Posted on 03/09/2013 8:04:06 AM PST by Cold Case Posse Supporter
Now we are finally getting somewhere. Just like Obama is ineligible technically because his fathers British Nationality 'governed' his birth status in 1961, Ted Cruz is ineligible too. Fox News has confirmed it and rightly so. Sean Hannity made a huge blunder the other day and declared Ted Cruz a natural born citizen because he was born to a American mother in Canada. He was so wrong. Cruz is a 14th Amendment U.S. 'statutory' (not natural born) citizen which is something completely different than a Article 2 Section 1 Constitutional natural born Citizen which is explicitly designed only for the presidency by the framers.
Yes. It's not hard.
All you have to do is accept that citizenship in the United States was defined a good deal like it was in our mother country, England, and that "natural born citizen" really means "citizen at or by birth."
There is some indication that while the status of persons born on the soil (of both England and America) was never subject to any control of the legislature, it was different with those born to citizens abroad.
By this understanding, Congress has the authority to define who is and is not a citizen by birth (or a "natural born citizen") in the sole case of those born to American citizens abroad.
It's not that hard.
And you will have to get me his opinion on Aldo Mario Bellei, soonest. No doubt he will immediately see the glaring distinction between Bellei and Cruz.

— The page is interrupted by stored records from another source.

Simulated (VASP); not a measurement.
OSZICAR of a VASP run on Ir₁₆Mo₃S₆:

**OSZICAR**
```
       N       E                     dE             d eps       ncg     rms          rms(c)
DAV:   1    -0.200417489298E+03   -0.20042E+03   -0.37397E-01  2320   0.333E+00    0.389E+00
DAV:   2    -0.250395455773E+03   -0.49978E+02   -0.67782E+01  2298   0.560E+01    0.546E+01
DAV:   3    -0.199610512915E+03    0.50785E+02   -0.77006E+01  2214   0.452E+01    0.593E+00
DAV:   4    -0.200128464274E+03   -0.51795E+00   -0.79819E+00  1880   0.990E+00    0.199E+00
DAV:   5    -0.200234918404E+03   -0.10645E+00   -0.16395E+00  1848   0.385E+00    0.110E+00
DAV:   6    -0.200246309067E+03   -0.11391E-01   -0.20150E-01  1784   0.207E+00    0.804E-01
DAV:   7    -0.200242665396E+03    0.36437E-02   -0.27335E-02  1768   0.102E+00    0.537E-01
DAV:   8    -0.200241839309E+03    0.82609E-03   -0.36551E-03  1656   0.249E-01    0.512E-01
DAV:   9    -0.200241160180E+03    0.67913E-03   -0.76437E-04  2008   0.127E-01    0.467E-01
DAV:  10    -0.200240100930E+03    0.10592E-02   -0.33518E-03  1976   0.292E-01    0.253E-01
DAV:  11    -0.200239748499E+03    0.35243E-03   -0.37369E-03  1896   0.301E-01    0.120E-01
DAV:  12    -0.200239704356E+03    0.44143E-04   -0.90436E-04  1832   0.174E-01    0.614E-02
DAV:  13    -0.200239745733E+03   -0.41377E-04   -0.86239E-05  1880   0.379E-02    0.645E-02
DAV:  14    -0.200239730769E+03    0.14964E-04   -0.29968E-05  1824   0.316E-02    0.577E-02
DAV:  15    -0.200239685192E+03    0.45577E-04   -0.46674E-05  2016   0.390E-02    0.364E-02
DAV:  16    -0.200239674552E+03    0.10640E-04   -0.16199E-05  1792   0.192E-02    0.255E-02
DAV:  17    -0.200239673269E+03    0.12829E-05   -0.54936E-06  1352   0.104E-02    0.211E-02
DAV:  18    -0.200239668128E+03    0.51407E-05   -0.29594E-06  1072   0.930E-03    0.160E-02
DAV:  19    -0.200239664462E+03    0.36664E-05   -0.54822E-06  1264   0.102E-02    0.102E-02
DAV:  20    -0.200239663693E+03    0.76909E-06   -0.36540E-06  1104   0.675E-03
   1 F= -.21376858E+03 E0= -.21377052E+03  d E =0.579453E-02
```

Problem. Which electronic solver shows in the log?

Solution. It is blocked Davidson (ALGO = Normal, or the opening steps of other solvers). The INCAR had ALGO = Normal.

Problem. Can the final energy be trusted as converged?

Yes, they fully supported THIS:
Who would have thought the founders were such idiots? Jeff Winston, obviously.
Birth Tourism Jeffy baby! It's baked into the cake!
Big whoop. You might as well reference the antecedent to his ‘therefore’, which is simply that those who are citizens of the individual states in the United States are also citizens of the United States.
He’s really no expert or even acknowledging of the concept of natural born citizen as otherwise documented and understood at the time.
IMO your argument has de facto won since Obama took office and the stricter definition is never going to be enforced. But I’m in no way convinced that that’s what the framers meant and it is disingenuous to simply pretend that the stricter definition didn’t exist at the time the Constitution was written.
Also, I am probably closer to being a Cruz Republican than any other type of Republican I can name by an individual.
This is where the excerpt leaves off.